This happened a couple weeks ago, and I still can't decide if it was dangerously foolish or not.

Me and a friend were climbing Mount Adams (NH), and we had a terrible forecast for the afternoon but hoped to beat it with an early start. Unsettling (but not necessarily alarming) clouds are moving towards us early. Near the top of King's Ravine it starts sprinkling and we hear a very distant rumble of thunder. We keep going, deciding that even if it gets bad we don't want to descend that route. Ten or so minutes later, right before we top out of the ravine, we see one still distant but slightly closer flash of lightning. Initially I call it, but we decide to sit and see what happens. We wait a while (~10 minutes) in the now steady rain and observe no more electrical activity, nor do we the entire rest of the climb. Seeing that the storm doesn't seem to be increasing, and knowing that there is a relatively quick descent to protection should it do so, we decide to go on.

This moment is the first decision I'm unsure of. It seems, to at least some degree, reckless, but to what extent? Was this a potentially lethal bad decision, or is it understandable in the scope of the inherent risks one faces mountaineering?

The rest of the climb went as follows: we continue up with the storm steadily increasing and eventually turn around a couple hundred feet from the summit due to hail, heavy rain, and high winds. We descend back to the top of the ravine, at which point the storm has calmed considerably (back to a sprinkle). I decide to race back up alone while my partner begins descending the Airline. Storm again increases (but not quite to the point which it had before), the last few hundred feet of vertical is totally socked in, and I get to spend the most harshly beautiful and sublime three minutes of my life on the summit. Descent was uneventful except for the strongest winds I've had the pleasure to experience.

What of the second decision to ascend? There are additional risks going alone, but at the same time we had now experienced the storm cycle a bit and had gone ~45 minutes without any lightning.

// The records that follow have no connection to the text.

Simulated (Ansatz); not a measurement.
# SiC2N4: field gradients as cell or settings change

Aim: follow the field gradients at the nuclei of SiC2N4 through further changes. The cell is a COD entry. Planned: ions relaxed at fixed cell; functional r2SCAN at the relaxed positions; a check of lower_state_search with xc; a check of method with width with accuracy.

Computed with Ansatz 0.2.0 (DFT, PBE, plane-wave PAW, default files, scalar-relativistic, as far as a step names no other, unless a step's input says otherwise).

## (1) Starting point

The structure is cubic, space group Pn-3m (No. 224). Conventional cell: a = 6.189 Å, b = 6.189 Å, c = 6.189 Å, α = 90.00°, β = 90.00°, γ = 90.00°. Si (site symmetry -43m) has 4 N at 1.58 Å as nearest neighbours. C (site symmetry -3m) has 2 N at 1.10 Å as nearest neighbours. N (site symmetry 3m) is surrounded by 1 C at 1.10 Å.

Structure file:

If this had been a Rocky Mountain peak I would have descended as soon as I realized I could not beat the storm clouds back down, regardless of lightning or not. Additionally, if the route had been more committed I would not have attempted it in questionable conditions. I think I viewed this as a "normal" (meaning not a violent one specifically caused by the uplift mechanism granted by a mountain range) storm which I happened to be on a mountain during, and the absence of electrical activity made me think that the decisions to ascend were within the realm of acceptable risks. `

What do you think?

Also, I'm sorry for the wall of text, but I was trying to include as many of the relevant details as possible so as to gain the most insightful feedback.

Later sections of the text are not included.